CBN intervention fails to calm market

The CBN had stepped in with a $250 million injection in a bid to ease supply shortages across the forex market. An extra $80 million was also released within the same week. Despite these efforts, the dollar shortage persisted, and the exchange rate came under renewed pressure. Importers, manufacturers, and other market participants continued to chase dollars, pushing the naira lower.

Traders said the interventions were too small relative to the size of pent-up demand in the system. Many businesses are still struggling to access forex for raw materials and equipment, keeping demand elevated.

External reserves climb to $51.74 billion

Despite the weaker exchange rate, Nigeria’s external reserves continued their upward trajectory, providing a positive signal for the country’s external position. Gross external reserves rose by $217.75 million to $51.74 billion as of July 9. This marked the ninth consecutive week of growth, after reserves had increased by $170 million to $51.46 billion at the end of June.

The steady rise in reserves suggests that the CBN is still able to attract dollar inflows, even as it sells forex to defend the naira. Analysts say the reserve build-up could give the central bank more room to manage the exchange rate in the coming weeks.

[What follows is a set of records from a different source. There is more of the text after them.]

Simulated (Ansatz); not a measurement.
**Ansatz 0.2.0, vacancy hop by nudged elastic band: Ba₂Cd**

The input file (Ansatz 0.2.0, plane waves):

What this means for the naira and businesses

The combination of rising reserves and persistent dollar demand leaves the naira in a tight spot. While the CBN’s intervention shows it is willing to defend the currency, the scale of demand means the pressure is unlikely to ease soon. For Nigerian businesses that rely on imported inputs, the weaker naira raises costs and squeezes margins. Consumers may also feel the pinch as imported goods become more expensive. The coming weeks will show whether the CBN can sustain its intervention pace without draining the reserves it has worked to build up.